What is downloading?
Downloading is the transmission of a file or data from one computer to another over a network, usually from a larger server to a user device. Download can refer to the general transfer of data or to transferring a specific file. It can also be called to download, DL or D/L.
All internet use requires downloading data. While browsing websites or using apps, the computer or mobile device is downloading data. This data could be the text, images or videos used on the pages or apps that users visit. Most of this data is only kept for long enough for it to be used once and then removed from the device.
When users want to keep the data on their device, they download the data to it. This could be a file, document or app that they want to keep permanently. When they download it, users make a copy of the data from what is on the central computer, called the server.
In general use, the word download is used for both the process of copying the data and for the resulting file. Download is also mostly used in the context of copying data from a larger central server. While not a hard-and-fast rule, if the data is moving between two peer client devices or between two pieces of local data storage, such as from a compact disc to a hard disk drive, it would be called transferring data and not downloading.
Taking data or a file from a client device and copying it to a server is called an upload.
What is download speed?
Download speed is a measure of how much data can be transferred from an arbitrary internet location to a user's device in a second. It is typically measured in megabits per second (Mbps). The higher the number, the faster the connection. The maximum capacity to transfer data of a wired or wireless network in a certain amount of time is referred to as bandwidth.
In the United States, 25 Mbps or over is considered broadband internet speed.
For most home or personal internet connections, the upload speed is lower than the download. This is because, for most people, they need to download far more data than they need to upload, so downloads are prioritized by the internet service provider (ISP). Businesses may benefit from having the same upload speed as their download; this is called having a symmetrical internet connection.
An ISP will advertise the fastest possible theoretical download speed, but many factors can affect real-world download speed. Older home networking or Wi-Fi routers may not be able to provide fast enough connections to support modern internet connections. Poor cellphone or Wi-Fi signal strength also results in slow downloads. In addition, the speed of the server that users are downloading from may not be especially fast.
For example, large companies have many servers with exceptionally fast internet connections that can support many devices downloading at high speed simultaneously. But smaller companies may only have one server that is easily overwhelmed by many people trying to download something, and the resulting download is slow.
What is the difference between download, cache and stream?
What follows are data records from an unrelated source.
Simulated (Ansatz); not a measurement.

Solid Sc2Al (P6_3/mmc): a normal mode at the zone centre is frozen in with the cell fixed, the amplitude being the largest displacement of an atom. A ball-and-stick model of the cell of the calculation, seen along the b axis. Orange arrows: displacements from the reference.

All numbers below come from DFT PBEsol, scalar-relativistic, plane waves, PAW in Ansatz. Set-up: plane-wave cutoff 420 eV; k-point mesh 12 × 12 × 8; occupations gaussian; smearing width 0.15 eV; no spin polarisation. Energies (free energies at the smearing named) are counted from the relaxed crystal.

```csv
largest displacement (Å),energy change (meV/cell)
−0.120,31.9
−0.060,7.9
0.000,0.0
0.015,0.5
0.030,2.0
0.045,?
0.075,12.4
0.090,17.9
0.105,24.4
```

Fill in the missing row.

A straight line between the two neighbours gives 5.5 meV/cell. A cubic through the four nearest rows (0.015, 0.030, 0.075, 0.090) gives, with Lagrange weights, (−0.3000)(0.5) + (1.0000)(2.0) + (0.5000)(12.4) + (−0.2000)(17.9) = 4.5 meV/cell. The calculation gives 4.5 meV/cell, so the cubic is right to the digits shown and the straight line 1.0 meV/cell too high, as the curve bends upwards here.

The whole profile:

When transferring a file to a device, such as for music or a video, users may have the option to download, cache or stream it. While there is not a hard-and-fast rule for how different companies use these terms, in general, a download is a permanent copy, a cache is a temporary copy and a stream is only copied as it is used.
To download the data means to have a permanent copy. The full data is kept on a local device. Usually, end users manage the copy and have access to use it as much as they want. They may be able to copy it to another device. An example download would be to save a copy of a document to a device so it is always available.
A cached copy is generally a whole copy that is on the device, but it is managed by the program and not the user. It may not be complete and may require that the service be contacted before it can be used again. The program decides how long the cache copy will exist and may delete it as needed. Having cached data is beneficial because less data needs to be transferred and it makes the content available faster. Usually, the user will not be able to use the data outside the program. An example of a cache would be a music service having a cache so the songs don't need to transfer data each time they are played or so that they can be available for offline playback.
A streamed copy is when the data is only sent to the device just before it is needed and is not kept after it has been used. This is most often used for music and movies. Often, only a few moments ahead of what is being viewed is sent to the end-user device. The data is kept in a temporary buffer before it is shown. Once the content is finished, the data is deleted. If the person wants to view it again, another copy needs to be streamed from the server. An example of a stream is when an online video service sends the video data as it is needed, but if the internet is removed, the stream ends.
Ways to download
There are a variety of ways to download data, including the following.
Hypertext Transfer Protocol (HTTP) downloads use the same protocol as browsing websites to send the file data. It is the most popular way to download files from the internet. All web browsers use this to download files directly. HTTP does not support pausing or resuming failed downloads natively.
File Transfer Protocol (FTP) is one of the oldest protocols for downloading files. It is used by a dedicated program to log on to an FTP server to browse and download. It can be used with passwords and be encrypted by using FTP Secure.
Peer-to-peer (P2P) downloads use special clients and protocols to send and receive files without a central host. A popular P2P protocol is BitTorrent.